Hello, I have been testing an Intel E810-CQDA 2x100GbE network card using FreeBSD-12.2 (GERNRIC+INVARIANTS). When using both ports in netmap mode with 16 queues, I have observed a panic after seeing messages like: ice1: Rx queue 13 disable timeout (seen on both ice0 and ice1, different queue numbers) print to the console. Digging into the cause of that error message, I discovered it is printed when ice_is_rxq_ready() returns ETIMEDOUT because the queue is not in a consistent state after looping ICE_Q_WAIT_RETRY_LIMIT(5) times with a delay of 10us each loop. For testing, I increased ICE_Q_WAIT_RETRY_LIMIT to 500 (total delay of 5ms possible) and returned the index from ice_is_rxq_ready() when the state became consistent so I could view the actual delays required. A few minute test starting and stopping pkt-gen instances on both ice0 and ice1 gave me the following data. Second column is delay in us; first column is count of rows. 4952 0 2561 10 186 20 92 40 78 30 22 50 5 60 2 130 1 70 1 90 1 100 1 120 1 150 1 190 So the default timeout of 50us does cover the majority of queue commands but in just a few minutes I observed the driver needing up to 190us for a queue to become consistent. This testing was performed on an AMD Threadripper 3990x supporting PCIe4.
Can you provide a detailed procedure for reproduction?
(In reply to Piotr Kubaj from comment #1) Hello and sorry for the delay. I have attempted to reproduce this issue but no longer have access to that hardware from two years ago and have moved to newer versions of FreeBSD. This week I tested FreeBSD 12.3, 12.4, and 13.1 with the default limit of 5. I ran both ports of the card with 16 netmap queues per port. I restarted each pkt-gen multiple times, often while under a load of incoming packets, but could not cause a panic. Besides the OS version, the card NVM firmware version has also changed. During the original issue I was using 2.15 while my card now has 2.50.

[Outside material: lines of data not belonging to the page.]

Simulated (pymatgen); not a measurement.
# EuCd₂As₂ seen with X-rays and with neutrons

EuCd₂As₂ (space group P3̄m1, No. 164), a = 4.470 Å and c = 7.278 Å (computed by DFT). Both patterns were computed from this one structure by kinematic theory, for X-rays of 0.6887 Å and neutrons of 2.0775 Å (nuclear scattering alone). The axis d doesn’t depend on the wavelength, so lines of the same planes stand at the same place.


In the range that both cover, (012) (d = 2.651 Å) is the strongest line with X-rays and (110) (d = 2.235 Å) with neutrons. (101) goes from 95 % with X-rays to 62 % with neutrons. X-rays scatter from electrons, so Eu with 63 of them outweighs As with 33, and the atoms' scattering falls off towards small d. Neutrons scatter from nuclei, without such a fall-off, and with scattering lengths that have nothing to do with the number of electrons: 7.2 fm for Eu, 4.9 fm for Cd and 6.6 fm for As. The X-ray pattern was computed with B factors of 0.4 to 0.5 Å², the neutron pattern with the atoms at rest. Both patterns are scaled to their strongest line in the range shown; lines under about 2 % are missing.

It's possible then that this may have been a firmware issue that got fixed; the hardware spec indicates that the delay in the hardware should never exceed ~10us.
Nice, then it could be that your issue was fixed in some version upgrade. Newer FreeBSD versions always brought newer ice versions. BTW, right now the firmware is at version 4.0 or 4.1 (I'm not sure). Since you can't reproduce it, I'm closing this issue for now. Reopen it, if it happens again.